EL PASO, Texas (Border Report) – The saga of two Guatemalan activists victimized in two countries and denied lawful entry into the United States has taken an unexpected turn.
Gaspar Cobo, 32, and Francisco Chavez, 45, were recently released from a U.S. Immigration and Customs Enforcement (ICE) facility and allowed to continue asylum claims safe in El Paso, their lawyer said.
The two returned to the U.S. in November, literally running from a drug cartel in Juarez, Mexico. They had been sent to Mexico in 2019 after filing asylum claims and being placed in the Migrant Protection Protocols (MPP) program. Their claim is based on death threats received in Guatemala stemming from Chavez’s testimony of an army massacre in an Indian village in 1982 and Cobo’s activism against the ongoing exploitation of Maya Ixil lands in Guatemala.
The law office of Carlos Spector and various nonprofits in El Paso and Juarez assisted Cobo and Chavez during their wait. However, like many asylum-seekers staying in dangerous Mexican border cities, the pair became the target of Mexican gangs.
In November, “they became the target of a Mexican cartel who extorted them, threatening their lives, demanding money. The cartel even texted them a map pinpointing where the two were living. Again, they were forced to flee, changing residences and leaving their jobs,” Spector’s office said.
The pair in June 2019 had already allegedly been robbed by police in Parral, Mexico, abandoned by smugglers in a Juarez stash house and threatened by police for “slandering” their colleagues.
Like he did in 2019, Spector said he took them to a U.S. port of entry where they passed a credible fear interview. This time, they were not returned to Mexico, but were placed in an ICE detention facility for more than two months.
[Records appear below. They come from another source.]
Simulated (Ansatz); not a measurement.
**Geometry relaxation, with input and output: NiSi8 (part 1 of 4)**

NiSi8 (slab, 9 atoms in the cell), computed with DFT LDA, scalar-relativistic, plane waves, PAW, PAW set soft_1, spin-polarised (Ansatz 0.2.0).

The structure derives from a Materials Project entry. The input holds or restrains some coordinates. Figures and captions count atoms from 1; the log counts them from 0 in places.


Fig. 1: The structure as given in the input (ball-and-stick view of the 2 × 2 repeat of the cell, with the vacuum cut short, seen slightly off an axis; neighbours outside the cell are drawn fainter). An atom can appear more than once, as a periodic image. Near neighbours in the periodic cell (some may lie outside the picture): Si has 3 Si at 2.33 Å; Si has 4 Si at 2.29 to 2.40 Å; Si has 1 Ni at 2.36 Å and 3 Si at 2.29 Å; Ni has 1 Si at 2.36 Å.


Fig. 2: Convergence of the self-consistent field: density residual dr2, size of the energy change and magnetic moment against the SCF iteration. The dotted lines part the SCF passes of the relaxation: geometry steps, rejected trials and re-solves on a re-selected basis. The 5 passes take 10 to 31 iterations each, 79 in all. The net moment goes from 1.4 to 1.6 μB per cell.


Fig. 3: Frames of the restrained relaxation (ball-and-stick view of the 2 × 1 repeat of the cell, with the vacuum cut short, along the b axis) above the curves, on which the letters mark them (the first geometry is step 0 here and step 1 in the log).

“This is as significant a case as I’ve ever had in my long career as an immigration attorney. It is an honor to provide these incredibly brave human rights activists legal representation as a means to advance their efforts to seek justice for the Maya Ixil people,” Spector said.
Appearing on a Zoom video call, the pair said they’re ready to resume their activism, albeit remotely.
“I came here not to seek a better life for myself, but to save my own life and call attention to what is happening in Guatemala,” Cobo said. “There is impunity. Yes, we have a justice system, but it’s sold out to national and international companies bent on exploiting us and our lands.”
Cobo, who in addition to his environmental activism took it upon himself to protect people like Chavez — survivors of army massacres in the 1980s — left after receiving a direct death threat following the murder of a fellow activist. The threat, he said, came from those trying to erase all traces of army abuses in Mayan communities in the 1980s.
Chavez was 6 when the army killed many of the men in his village and took him and his little sister captive. In a previous interview, he described how he clung to his sister to prevent soldiers giving her up for adoption at a camp. His testimony of the massacre was part of the evidence that convicted former Guatemalan President Efrain Rios Mont of war crimes.
“Friends of Rios Mont and the state want to deny there was genocide. I left to save my life but I will continue fighting for justice from exile,” he said on the Zoom call.
The pair are starring in online meetings of Indigenous groups fighting for human rights and the environment in Maya Ixil lands.
Chavez and Cobo describe their detention as “painful” and “psychological torture.”
“The treatment is humiliating. They don’t want your here. They wish you had never crossed their path,” Chavez said. “You have no choice but to endure that until you are free.”
Giovanni Batz, Presidential Post-Doctoral Fellow at UC-Davis and affiliate faculty member at New Mexico State University, said the government of Guatemala has a history of corruption and acquiescence to domestic and foreign commercial interests.
“With the Biden administration we are at another crucial political junction in terms of American policy in Central America,” Batz said. “Biden is talking about a $4 billion investment in Central America to curb migration. But while drug-traffickers and gang-bangers exist in Central America, we also have to look at state-sponsored violence, at the persecution of Indigenous leaders. It’s very dangerous for anyone to stand up against impunity and corruption in the government.”
He said that instead of funding further militarization in Guatemala to prevent migration, Biden should empower local communities and organizations.
“There should be no criminalization of migrants, no militarization of the region,” he said. “The U.S. government pressures Mexico into repressing migrants from Central America, then presses Guatemala into repressing carvans from Honduras and El Salvador.”
Spector agrees that sending money to Central American regimes with a questionable track record isn’t enough to quell the surge in migration.
“The best way to stop migration is not to send money to the government but to support civil organizations in Guatemala who are fighting for the future of their country, to let them know they have our support,” Spector said.
He also urged better communication with grassroots communities.
“There’s a lot of confusion as to who qualifies for asylum. Having economic or violence problems doesn’t mean you will get in or qualify for asylum,” he said. “You must talk to a lawyer before coming so as to not be incarcerated by ICE and then expelled to Mexico, which can be just as bad.”